Increased GPU memory demand when loading from checkpoint

Hi,

I have been observing some memory issues for quite a while. Whenever I resume training from a checkpoint more GPU memory is required than when running from scratch. I have observed this independent of architecture/application (NLP, Vision). It’s hard to quantify because it depends on the model, but I’d guess it is around 5-10%. Consequentially, I have to reduce the batch size in order to continue training from a checkpoint, which is a bit painful.
Any idea?

1 Like

How are you measuring the memory usage?
Note that PyTorch uses a custom memory allocation, which caches the device memory.
nvidia-smi will this give you the memory usage of the CUDA context, the allocated as well as the cached memory.
Since you have to reduce the batch size, it seems that the memory might indeed to growing.
Since you are observing this behavior in a lot of use cases, could you post a simple code snippet to reproduce this behavior, please?

model = VAE(...)
pretrained_dict = torch.load(os.path.join(FLAGS.savedir,FLAGS.loadmodel))
model.load_state_dict(pretrained_dict)

I observed this also using the Huggingface BERT implementations. Yes, nvidia-smi.

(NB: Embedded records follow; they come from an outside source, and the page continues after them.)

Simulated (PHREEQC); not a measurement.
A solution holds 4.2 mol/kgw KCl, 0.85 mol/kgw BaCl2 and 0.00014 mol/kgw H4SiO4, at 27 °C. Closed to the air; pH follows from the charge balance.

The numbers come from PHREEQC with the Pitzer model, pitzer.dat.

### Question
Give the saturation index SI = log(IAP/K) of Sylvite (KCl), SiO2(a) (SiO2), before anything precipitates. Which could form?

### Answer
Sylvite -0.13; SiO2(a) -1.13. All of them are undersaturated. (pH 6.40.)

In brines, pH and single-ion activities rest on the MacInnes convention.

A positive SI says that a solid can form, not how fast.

Here is the memory footprint when training from scratch:

+-----------------------------------------------------------------------------+
| Processes:                                                       GPU Memory |
|  GPU       PID   Type   Process name                             Usage      |
|=============================================================================|
|    0     32630      C   python                                     11985MiB |
+-----------------------------------------------------------------------------+

Memory footprint when continuing from checkpoint:

+-----------------------------------------------------------------------------+
| Processes:                                                       GPU Memory |
|  GPU       PID   Type   Process name                             Usage      |
|=============================================================================|
|    0     32707      C   python                                     15045MiB |
+-----------------------------------------------------------------------------+
 File "/home/ubuntu/anaconda3/envs/pytorch_p36/lib/python3.6/site-packages/torch/tensor.py", line 195, in backward
    torch.autograd.backward(self, gradient, retain_graph, create_graph)
  File "/home/ubuntu/anaconda3/envs/pytorch_p36/lib/python3.6/site-packages/torch/autograd/__init__.py", line 99, in backward
    allow_unreachable=True)  # allow_unreachable flag
RuntimeError: CUDA out of memory. Tried to allocate 576.00 MiB (GPU 0; 15.75 GiB total capacity; 12.94 GiB already allocated; 392.88 MiB free; 14.38 GiB reserved in total by PyTorch)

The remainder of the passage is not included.